IFRS 9 financial instruments

  • Introduction: The IASB has completed IFRS 9, the replacement for IAS 39, in phases. The IASB first issued IFRS 9 in 2009 with a new classification and measurement model for financial assets followed by requirements for financial liabilities and derecognition added in 2010. Subsequently, IFRS 9 was amended in 2013 with the addition of new general hedge accounting requirements. The final version of IFRS 9 published in July 2014 amends the classification and measurement of financial assets and introduces a new expected loss impairment model. The latest version of IFRS 9 will supersede all previous versions of the standard. However, there is an option to elect to apply the earlier versions of IFRS 9 for a limited period as long as the date of initial application is before 1 February 2015.


IFRS 9 is mandatory for annual periods beginning on or after 1 January 2018. IFRS 9 will need to be endorsed by the EU, though, before it can be applied by entities reporting under EU endorsed IFRS.

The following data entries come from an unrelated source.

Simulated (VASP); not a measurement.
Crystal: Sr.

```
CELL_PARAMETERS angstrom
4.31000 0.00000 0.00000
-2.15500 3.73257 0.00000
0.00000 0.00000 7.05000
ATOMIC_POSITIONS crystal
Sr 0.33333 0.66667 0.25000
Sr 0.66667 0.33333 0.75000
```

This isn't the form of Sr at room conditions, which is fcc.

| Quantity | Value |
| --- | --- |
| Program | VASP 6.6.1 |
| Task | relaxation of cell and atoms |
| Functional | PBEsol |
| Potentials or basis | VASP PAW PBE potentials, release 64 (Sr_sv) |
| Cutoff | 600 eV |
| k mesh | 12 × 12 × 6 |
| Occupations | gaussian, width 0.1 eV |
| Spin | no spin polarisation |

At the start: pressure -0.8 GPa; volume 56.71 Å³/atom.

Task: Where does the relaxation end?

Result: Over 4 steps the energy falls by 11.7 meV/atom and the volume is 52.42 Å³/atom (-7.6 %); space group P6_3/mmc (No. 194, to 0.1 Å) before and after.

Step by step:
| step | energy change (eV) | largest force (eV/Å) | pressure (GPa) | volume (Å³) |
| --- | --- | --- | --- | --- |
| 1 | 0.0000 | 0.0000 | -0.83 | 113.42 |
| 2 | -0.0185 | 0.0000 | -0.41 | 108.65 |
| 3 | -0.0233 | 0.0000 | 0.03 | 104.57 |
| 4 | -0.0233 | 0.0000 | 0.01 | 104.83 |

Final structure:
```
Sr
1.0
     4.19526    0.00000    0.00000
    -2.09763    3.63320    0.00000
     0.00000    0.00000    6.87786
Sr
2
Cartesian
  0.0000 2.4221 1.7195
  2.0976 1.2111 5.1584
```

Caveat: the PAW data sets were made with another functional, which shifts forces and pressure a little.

  • Classification and measurement: IFRS 9 applies a dual test, based on contractual cash flow characteristics and the entity’s business model, to determine the classification of financial assets. Where a financial asset’s contractual cash flows are solely a return of principal and interest on the principal outstanding it is measured at (i) amortised cost if it is held within a business whose objective is to hold financial assets to collect the contractual cash flows, or (ii) fair value through other comprehensive income (FVTOCI) if it is held within a business whose objective is to hold financial assets to collect the contractual cash flows and to sell the financial assets, or (iii) fair value if the business models in (i) or (ii) do not apply. Where a financial asset’s contractual cash flow is not solely a return of principal and interest on the principal outstanding it is always measured at FVTPL. Separation of embedded derivatives in financial assets is not permitted.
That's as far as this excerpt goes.